Hi @Eilidh_Radcliff,
You are currently calculating the PCE coefficients using the expectation y_\alpha=\mathbb{E}[\Psi_\alpha(\boldsymbol{X})\mathcal{M}(\boldsymbol{X})] (refer to Eq. (1.25) in the UQLab user manual), which you are computing via Monte Carlo integration. While this method is valid, it is not the most efficient approach. For example, UQLab approximates this expectation using quadrature which significantly reduces the number of samples needed. You can see the impact this has in the example below.
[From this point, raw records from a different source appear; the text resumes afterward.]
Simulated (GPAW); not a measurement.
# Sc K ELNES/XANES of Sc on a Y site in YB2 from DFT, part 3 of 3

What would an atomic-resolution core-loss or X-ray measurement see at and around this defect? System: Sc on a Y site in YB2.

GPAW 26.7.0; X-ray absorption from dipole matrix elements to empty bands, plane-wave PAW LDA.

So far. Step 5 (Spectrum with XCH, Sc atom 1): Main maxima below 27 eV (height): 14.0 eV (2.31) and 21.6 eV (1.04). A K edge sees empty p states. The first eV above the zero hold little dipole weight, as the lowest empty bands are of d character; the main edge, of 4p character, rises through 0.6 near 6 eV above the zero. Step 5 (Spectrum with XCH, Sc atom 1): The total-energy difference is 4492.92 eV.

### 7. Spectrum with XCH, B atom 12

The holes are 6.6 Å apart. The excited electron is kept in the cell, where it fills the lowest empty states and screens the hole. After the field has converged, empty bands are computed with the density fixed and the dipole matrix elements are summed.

However, it is unclear from your example what exactly you are doing with UQLab. By default, UQLab calculates the coefficients using regression or LARS to be more specific. To make a meaningful comparison between your implementation and UQLab’s, it is also essential to ensure both use the same data points.
Unless for educational purposes, I would generally not recommend implementing PCE from scratch. It may be better to rely on existing implementations that incorporate state-of-the-art techniques. They are often challenging to develop and optimize but also deliver in many cases significantly better results.
I hope this brings some clarity!
Best regards,
Styfen
Click me
import numpy as np
from numpy.polynomial.hermite import hermgauss
from scipy.stats import norm, qmc
def Y(x):
return 5*x**3 - 3*x**2 + 2*x + 4
def H0(x):
return 1
def H1(x):
return x
def H2(x):
return (x**2 - 1) / np.sqrt(2)
def H3(x):
return (x**3 - 3*x) / np.sqrt(6)
# -------------------------------------------------------------------
# Use Gaussian quadrature
# -------------------------------------------------------------------
N = 4 # Number of quadrature points
nodes, weights = hermgauss(N)
# Transform to standard normal
x_samples_normal = np.sqrt(2) * nodes
Y_samples_normal = Y(x_samples_normal)
H0_samples = H0(x_samples_normal)
H1_samples = H1(x_samples_normal)
H2_samples = H2(x_samples_normal)
H3_samples = H3(x_samples_normal)
# Compute coefficients using quadrature
a0 = np.sum(weights * Y_samples_normal * H0_samples) / np.sqrt(np.pi)
a1 = np.sum(weights * Y_samples_normal * H1_samples) / np.sqrt(np.pi)
a2 = np.sum(weights * Y_samples_normal * H2_samples) / np.sqrt(np.pi)
a3 = np.sum(weights * Y_samples_normal * H3_samples) / np.sqrt(np.pi)
print("a0 = {:.2f}, a1 = {:.2f}, a2 = {:.2f}, a3 = {:.2f}".format(a0, a1, a2, a3))
# -------------------------------------------------------------------
# Use MC integration
# -------------------------------------------------------------------
N = 1_000_000 # Number of samples
sampler = qmc.LatinHypercube(d=1)
sample = sampler.random(n=N)
x_samples_normal = norm.ppf(sample) # Transform to standard normal
Y_samples_normal = Y(x_samples_normal)
H0_samples = H0(x_samples_normal)
H1_samples = H1(x_samples_normal)
H2_samples = H2(x_samples_normal)
H3_samples = H3(x_samples_normal)
a0 = np.mean(Y_samples_normal * H0_samples)
a1 = np.mean(Y_samples_normal * H1_samples)
a2 = np.mean(Y_samples_normal * H2_samples)
a3 = np.mean(Y_samples_normal * H3_samples)
print("a0 = {:.2f}, a1 = {:.2f}, a2 = {:.2f}, a3 = {:.2f}".format(a0, a1, a2, a3))